Farrah Pepper, lifelong New Yorker and double-NYU graduate (College of Arts & Science, B.A. and NYU School of Law, J.D.) is passionate about using legal technology to solve business challenges, create enterprise value, and reduce risk. The BYU Law community was recently privileged to hear from Pepper at the Future of Law Forum where she shared insights on navigating the rapidly changing world of legal technology. “You’ll be most successful in today’s legal market by finding ways to develop and connect with [core legal competencies] now,” she advised students. “That is the differentiator that a lot of employers are looking for.”

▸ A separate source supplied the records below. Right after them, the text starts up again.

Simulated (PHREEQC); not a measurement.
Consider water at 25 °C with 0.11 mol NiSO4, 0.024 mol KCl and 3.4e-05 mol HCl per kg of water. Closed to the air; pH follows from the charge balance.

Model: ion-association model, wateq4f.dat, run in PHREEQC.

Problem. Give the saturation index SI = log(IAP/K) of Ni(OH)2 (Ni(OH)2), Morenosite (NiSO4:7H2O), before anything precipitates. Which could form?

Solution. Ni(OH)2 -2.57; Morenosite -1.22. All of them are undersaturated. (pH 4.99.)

Pepper hasn’t always considered herself a tech-evangelist. Motivated by the “twin impulses” of storytelling and the law, Pepper originally planned to specialize in First Amendment Law. “I wanted to advocate for truth telling and fact finding in journalism,” she recalls. However, as a newly-hired junior associate at Gibson Dunn & Crutcher LLP, Pepper found herself “thrown head first into general litigation,” and she quickly became immersed in the pre-trial process of legal discovery. “Many cases don’t make it to trial,” she says. “You can live your whole career in the discovery phase—finding information, analyzing it, and using to to support your case.” In 2006, when amendments to the Federal Rules of Civil Procedure formally introduced electronically stored information as a new category of discoverable information, Pepper recognized an opportunity to become an expert in the emerging space. “I saw a gap,” she says. “It was a vacuum I was happy to fill.” Pepper proposed and ultimately founded an official practice group dedicated to e-discovery, a decision that she says opened up future opportunities. “I was a midlevel associate, but I wanted to bring value to everything I touched,” Pepper says. “You have to be the one driving activities for yourself.”
After a decade with Gibson Dunn, Pepper was recruited by GE as the company’s first dedicated legal expert on discovery. She created and led GE’s Discovery Center of Excellence, redefining the company’s approach to global discovery and data management. As Chief Legal Innovation Counsel at Marsh & McLennan, Pepper is founder and leader of the company’s Legal Innovation and Technology (LIT) team which includes the LIT innovation lab and discovery program. Pepper and her team focus on uncovering technologies that solve the problems of law in areas that are “ripe for disruption” including litigation, investigations, mergers and acquisitions, and contract artificial intelligence (AI). “One of my key ‘aha’ moments as a discovery expert is that so much of what is done in the space of discovery has application outside of it,” she says. “If you learn how to create good workflows for people, processes, and technology, it’s imprintable throughout the practice of law.”
Pepper encouraged students to “stay on the pulse” of promising legal technologies. “In today’s environment you need to hit the ground running,” she noted. “Be familiar with the ecosystem of tools that are out there and familiar with what those tools can do. Create a section on your resume that talks about your technology skill and competencies. Highlight and showcase your connectivity with technology. This will make you incredibly valuable to any organization. You really never know what’s going to be in your future journey.”